So I was doing my regular job, writing new queries to test out my team’s new databases on Vertica. And suddenly my senior manager sends out an email to all in the team asking an estimated disk space requirement for each of our work. I had to find out how much space the raw data files for a complete history that were used to load my databases occupy on disk.

I knew I could find this out by checking our archive space. We use linux. So suppose I stored my data files after zipping into ~myname/archive/ directory. I have 3 databases, each of which have two broad categories of files, stored in two subdirectories under a directory named after the database. Something like below:

~myname/archive > ls   
mydb1  
mydb2  
mydb3  
~myname/archive > cd mydb1  
~myname/archive/mydb1 > ls  
broadcategory1  
broadcategory2  
~myname/archive/mydb2 > ls  
broadcategory1  
broadcategory2  
~myname/archive/mydb3 > ls  
broadcategory1  
broadcategory2  

Each of the broadcategory directory would have subcategory directories which would depend on the database. So in my case I had something similar to this:

~myname/archive/mydb1/broadcategory1 > ls  
subcategory1  
subcategory2  
subcategory3  
~myname/archive/mydb1/broadcategory2 > ls  
subcategory1  
subcategory2  
subcategory3  
  
~myname/archive/mydb2/broadcategory1 > ls  
subcategory4  
subcategory5  
  
~myname/archive/mydb2/broadcategory2 > ls  
subcategory4  
subcategory5  
  
~myname/archive/mydb3/broadcategory1 > ls  
subcategory1  
  
~myname/archive/mydb3/broadcategory2 > ls  
subcategory1  

Now in each of those directories I had zip files with “yyyymmdd*history” in it’s name. That was how I could pick the right archive files. But we also had a policy of storing only 2 GB of data in a zip file. If a zip file was to be larger than 2GB then we would split it by generating a new zip file adding “_sequenceNumber” in its name. And not all database were refreshed with full history data on the same yyymmdd. Thus I would need to go in and check to figure out that. But once I find the right files all I had to do was run an unzip -v on the file and get the uncompressed files and sum it up and populate the results in a nice excel sheet and send it across.
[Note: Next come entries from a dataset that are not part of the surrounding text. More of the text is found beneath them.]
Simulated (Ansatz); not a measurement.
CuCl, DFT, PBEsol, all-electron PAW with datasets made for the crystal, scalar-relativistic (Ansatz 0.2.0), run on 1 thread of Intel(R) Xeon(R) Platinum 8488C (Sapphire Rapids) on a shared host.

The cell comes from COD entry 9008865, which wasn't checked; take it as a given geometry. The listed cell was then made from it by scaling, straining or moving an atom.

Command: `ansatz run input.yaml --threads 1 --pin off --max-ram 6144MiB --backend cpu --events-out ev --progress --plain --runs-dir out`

If I were to run unzip manually on each of those files traversing through the directory hierarchy, I would waste my entire day on it. Because there were quite a lot of zip files. Even then I did that manually for the first few files. When I got tired, I got reminded of the cool ‘xargs’. I decided to write a one liner which would help me get the information i need so that I can easily copy paste into excel. So unzip -v zipfile.zip would list out a few columns and the information would include: size of each uncompressed file, size of compressed version of the file, compression ratio of each file, etc. And in the end of listing all the files, it would sum up all the sizes and neatly print it out below as 4 different fields. I needed the first (total size of uncompressed files in the archive), second(total size of compressed files in the archive) and fourth field (total number of files). And I also wanted the name of each zip file, this was just to show the breakdown (if ever I was asked about how I calculated the size)

Now I know that I need to list out filenames using the file name pattern in each directory. I also know that I need to run unzip -v on each of those zip file names. And I needed the names of the files and also the last line of the unzip -v filename command. And after some trial and error using man and google, I came up with the series of commands below:

ls \*20130112\*history\*.zip | xargs -d '\\n' -I % sh -c 'unzip -v % | tail -n1 | awk -v fname="%" '\\''BEGIN{OFS=",";}{print fname,$1,$2,$4}'\\'''  

In case you didn’t understand what each of those pipe separated commands did read further. ’ls *20130112*history*.zip’ would list out all the files that match the pattern as a list. I pass this list on to xargs. Now xargs is a command that is used to accept arguments from stdin and run a variety of other commands on each of those arguments. To know more go to xargs - Wikipedia

To elaborate on xargs and the options that I used. ‘-d’ is used to denote the delimiter of the arguments. In my case the list of file names were separated by new lines as provided by ’ls’. So I specified “-d ‘\n’”. -I option of xargs is a way of marking a placeholder. -I is followed by ‘%’, this is telling xargs to replace all occurences of ‘%’ that followed with a filename.

‘sh -c’ is used to let me run commands within single quotes that followed in other words it is passing commands to ‘sh’ within single quotes. You can google about it.

In the quotes that follows I right the stuff that I actually need to collect.

unzip -v %   

The above unzip command would display what I mentioned earlier, the % would be replaced with the name of the zip file, one at a time. I pass on the output of this command to tail.

tail -n1   

Tail command by default prints out the last 10 lines of whatever stream is input to it. Here I’m passing in the output of unzip -v and I also use the option -n1 to retrieve only the last 1 line. The output of this is passed on to an awk command.

Now I can’t teach you awk. Not that I don’t like it. But because someone has already taken all the pain in the world to put together the best tutorial I’ve ever seen on the web about awk here: Awk Tutorial. So I’ll just explain the options that I have used with awk.

awk -v  

The option defines a variable that can be used inside the awk’s script. So I’ve declared a variable fname with the value of % (which is nothing but the name of the file). Now you might see an awkward cluttered set of single quotes and a backslash. To know more about quoting on bash please use google. Sorry for being lazy. The idea was to get the quote that is used to begin an awk script inside the quotes in which we pass all these commands to ‘sh -c’.

Then I define the Output Field Separator (OFS) as a simple comma. Because I intend to copy comma separated values and paste it into MS Excel and get it into different columns automatically for me. And finally I print out the fname variable, the first field, second field and fourth field. These fields are explained above.